Monday, 9 November 2020

"I'M OUT!"

Dragon’s Den and The Bidding Room are TV programmes where these words are heard.  People who displease their peers are “ghosted” or “cancelled”. Rejection is sadly part of our culture now.

Still, it was a surprise when a friend who’s always been engaged in events and current thinking sent an e-mail saying he’d had enough … so no more USA, land of lost souls and close to Civil War (again) – no more Guardian (the paper which just tells you what’s wrong with the world) - no more FT (the paper that always knows best) – no more Boris and “the schoolboys round him” – no more Twitter, WhatsApp, Facebook – no more Nigel Farage (oh no, not him again surely?). In short, he’s “out”. Like Leslie Bricusse’s and Anthony Newley’s musical he’s declared “Stop the world – I want to get off.”


I sympathise even empathise but I won’t accept that things are so awful that they cannot be lived with any more. 

The biggest threat to the UK economy is this retirement malaise leading to a collective sense of unproductive despair. The continued furlough makes things worse because many people can afford (just) to carry on not working. After a year of being in semi-retirement getting the car out of the garage and expecting it to start first time (let alone start at all) may be rather harder than the government hopes for. 

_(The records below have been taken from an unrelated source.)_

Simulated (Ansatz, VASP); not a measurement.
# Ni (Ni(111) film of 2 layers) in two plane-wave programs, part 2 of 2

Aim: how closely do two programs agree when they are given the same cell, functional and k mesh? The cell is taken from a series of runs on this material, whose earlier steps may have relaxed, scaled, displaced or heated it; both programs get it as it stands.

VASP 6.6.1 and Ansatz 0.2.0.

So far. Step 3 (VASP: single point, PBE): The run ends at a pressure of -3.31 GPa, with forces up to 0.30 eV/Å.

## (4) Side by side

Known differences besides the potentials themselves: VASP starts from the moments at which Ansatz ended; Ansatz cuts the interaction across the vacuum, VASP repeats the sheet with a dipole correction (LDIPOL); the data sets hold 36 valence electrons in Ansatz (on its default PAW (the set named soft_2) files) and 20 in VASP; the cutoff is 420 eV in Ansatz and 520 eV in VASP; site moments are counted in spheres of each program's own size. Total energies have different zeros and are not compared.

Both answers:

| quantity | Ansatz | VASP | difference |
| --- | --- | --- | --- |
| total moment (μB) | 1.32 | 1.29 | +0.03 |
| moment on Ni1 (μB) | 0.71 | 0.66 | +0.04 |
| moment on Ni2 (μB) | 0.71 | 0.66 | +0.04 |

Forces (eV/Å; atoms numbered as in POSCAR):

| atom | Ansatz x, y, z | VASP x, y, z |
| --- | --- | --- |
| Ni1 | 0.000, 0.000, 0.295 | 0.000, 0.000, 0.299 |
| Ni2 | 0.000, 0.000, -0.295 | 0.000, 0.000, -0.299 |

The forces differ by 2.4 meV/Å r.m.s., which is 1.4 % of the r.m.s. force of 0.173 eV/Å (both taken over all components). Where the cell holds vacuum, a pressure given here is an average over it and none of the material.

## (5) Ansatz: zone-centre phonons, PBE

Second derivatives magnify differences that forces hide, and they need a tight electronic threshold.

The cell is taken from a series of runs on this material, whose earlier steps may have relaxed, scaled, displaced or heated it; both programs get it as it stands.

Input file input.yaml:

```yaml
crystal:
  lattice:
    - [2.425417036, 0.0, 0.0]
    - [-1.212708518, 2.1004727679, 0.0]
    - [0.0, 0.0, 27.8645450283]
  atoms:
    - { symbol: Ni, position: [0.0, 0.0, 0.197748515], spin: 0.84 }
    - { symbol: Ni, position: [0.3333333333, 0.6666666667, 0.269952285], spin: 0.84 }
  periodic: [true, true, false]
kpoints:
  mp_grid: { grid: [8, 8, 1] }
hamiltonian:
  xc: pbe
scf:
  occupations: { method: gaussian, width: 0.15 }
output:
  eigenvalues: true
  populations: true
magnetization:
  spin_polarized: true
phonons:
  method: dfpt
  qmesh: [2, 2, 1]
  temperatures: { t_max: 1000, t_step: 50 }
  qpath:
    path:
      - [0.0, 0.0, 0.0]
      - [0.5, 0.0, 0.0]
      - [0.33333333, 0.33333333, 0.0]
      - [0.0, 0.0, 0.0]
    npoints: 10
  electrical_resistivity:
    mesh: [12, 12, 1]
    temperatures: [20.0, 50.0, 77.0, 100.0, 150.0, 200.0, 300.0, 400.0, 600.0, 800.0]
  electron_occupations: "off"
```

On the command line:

My suspicion has always been (and this has intensified) that the opportunities now are enormous. Opportunities to restructure radically, to relaunch, to be enterprising and free from the shackles of a treadmill clinging on to withering businesses, to break away from terrible management practices (private equity, hang your heads in shame), look for growth potential  and, finally, put your foot on the optimism accelerator and floor it.

I’m in. Otherwise I might as well be dead.

But not yet. Not yet. 

We need to give our politicians a kicking – all of them – because their lack of resolution and constant looking over their shoulder at what the Mail, Express or Guardian is going to write the next day or what trends on social media leads to sloppy thinking and bad decisions or no decisions at all.

We need to start planning for a new future not a back-to-normal. It’s winter and gardeners throughout the world are pruning, removing old plants, replenishing the soil and planning for the future. They are thinking, researching and are full of hope. Let’s think like gardeners not like MBAs.

And we need to think of new strategies. The Financial Times asked the right question of what a post Brexit Britain might look like. Professor Ian Angell wrote in his prophetic book, ‘The New Barbarian Manifesto’, 20 years ago, about a new kind of Britain which broke free of the Union and became a Singapore solely within the M25, in GDP per capita, a world beating entity. The Financial Times considered this concept more recently.  Venice even after they lost their unique benefit of being the only gateway to Asia when the Portuguese discovered a sea-route there, continued with a population of under 200, 000 creating wealth and success for two centuries until they became addicts of hedonism and went potty. 

We need to keep our brightest and best on side playing their best game. At worst our politicians and governments last only a few years. We, who believe in ourselves and our potential last much longer than they do.

Be in. And if I hear anymore of this “out” nonsense I’ll get cross.


1 comment:

John Eustace said...

Stop the world indeed. I don't think you ascribed the 'I give in' to me but it was close to a message I issued to my readers. 'I'm not going to talk about it' was my message. My reason being I need to be kinder to my fellow man and stop exposing the crap but reposition myself to be wholly positive in the face of ineptitude.